As Bitcoin defies market volatility, key technical and on-chain indicators suggest the bull run may not be over yet.
As traditional financial markets grapple with tariff-induced volatility, Bitcoin has remained remarkably resilient, maintaining its upward trajectory despite global economic uncertainty. With increasing geopolitical tensions and trade restrictions affecting legacy markets, investors are turning to Bitcoin as a hedge against inflation and currency devaluation.
But beyond macroeconomic drivers, technical and on-chain indicators also point toward continued bullish momentum for the premier digital asset. Two key metrics—Bitcoin’s 200-week moving average and the proportion of short-term holders—provide compelling evidence that Bitcoin’s bull run is far from over.
200-Week Moving Average
The top chart (below) highlights Bitcoin’s historical price movements in the 200-week moving average (200W MA), a well-respected long-term technical indicator. Historically, Bitcoin’s price has consistently rebounded from this level during major market corrections, signaling strong support. The chart shows previous instances, where Bitcoin found a bottom near this key average before embarking on a substantial uptrend.
According to TradingView, Bitcoin's 200-week simple moving average (SMA) is currently at a record high of $44,200. While this is a significant milestone, it's worth noting that it remains well below Bitcoin's all-time high of $69,000, reached in November 2021. Why is this important? Let me explain. Previously, bull markets have concluded with the 200-week SMA reaching the peak price of the previous cycle.
For example, the 2021 bull market ended with the SMA at $19,000 (the 2017 peak), and the 2017 bull market ended with the SMA at $1,200 (the 2013 peak). If this pattern continues, Bitcoin's current price range of $90,000 to $110,000 could signal a bullish breakout and the start of the next leg up. Fast forward to 2025, and we see Bitcoin not only holding above the 200W MA but also using it as a launchpad for further gains.
Short-Term Bitcoin Holders
The second chart focuses on Bitcoin’s long-term and short-term holder supply, offering insights into investor behavior. Historically, bull markets have coincided with a decline in short-term holder supply (red line), while long-term holders (blue line) accumulate more Bitcoin. This pattern suggests that speculative investors who buy during price surges eventually sell, while seasoned holders capitalize on dips and continue to strengthen their positions.
Since September, short-term Bitcoin holders (STHs), defined by Glassnode as those holding Bitcoin for under 155 days, have accumulated an additional 1.5 million BTC, bringing their total holdings to over 4 million BTC (second chart above). This represents an average monthly accumulation of roughly 300,000 BTC during a period when Bitcoin's price rallied from $60,000 to $109,000 before retracing below $100,000.

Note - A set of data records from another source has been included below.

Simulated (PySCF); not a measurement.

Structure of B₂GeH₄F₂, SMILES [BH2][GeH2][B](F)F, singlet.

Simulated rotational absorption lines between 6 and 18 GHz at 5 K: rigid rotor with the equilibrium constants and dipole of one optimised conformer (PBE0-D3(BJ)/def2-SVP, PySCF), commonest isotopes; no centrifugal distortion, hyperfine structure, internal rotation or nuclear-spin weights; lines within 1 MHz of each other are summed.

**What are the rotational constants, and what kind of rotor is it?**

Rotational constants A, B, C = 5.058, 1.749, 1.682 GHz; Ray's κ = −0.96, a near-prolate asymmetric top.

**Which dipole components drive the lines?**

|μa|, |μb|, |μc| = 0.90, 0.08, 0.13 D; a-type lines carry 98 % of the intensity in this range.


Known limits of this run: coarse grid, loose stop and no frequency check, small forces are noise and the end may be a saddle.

Historically, bull market peaks have coincided with STHs exhausting their buying power, a pattern observed in 2013, 2017, and 2021. However, at those previous peaks, STH holdings were significantly higher - 5 million BTC (2013), 6.2 million BTC (2017), and 4.6 million BTC (2021). The current STH holdings, being comparatively lower, suggest a potential for continued accumulation by new market participants, implying that this market cycle may still have room to expand.
Broader Macroeconomic Picture and Bitcoin’s Future
While technical indicators point toward continued bullish momentum, Bitcoin’s future price action will also be influenced by macroeconomic factors. Historically, digital assets have been susceptible to extreme volatility, and external shocks—such as regulatory changes, monetary policy shifts, or global economic slowdowns, could introduce short-term corrections.
However, Bitcoin’s increasing institutional adoption and its role as a hedge against financial instability suggest that its long-term growth remains intact. With supply dynamics favoring accumulation and the 200W MA acting as a solid foundation, the current bull cycle appears well-supported. Investors should remain cautious of short-term volatility & macroeconomic shocks, but recognize that Bitcoin’s fundamental strength continues to drive its long-term appreciation.
Disclaimer: The information provided in this article is for informational and educational purposes only and should not be construed as financial, investment, or trading advice. Readers are encouraged to conduct their own research before making any investment decisions.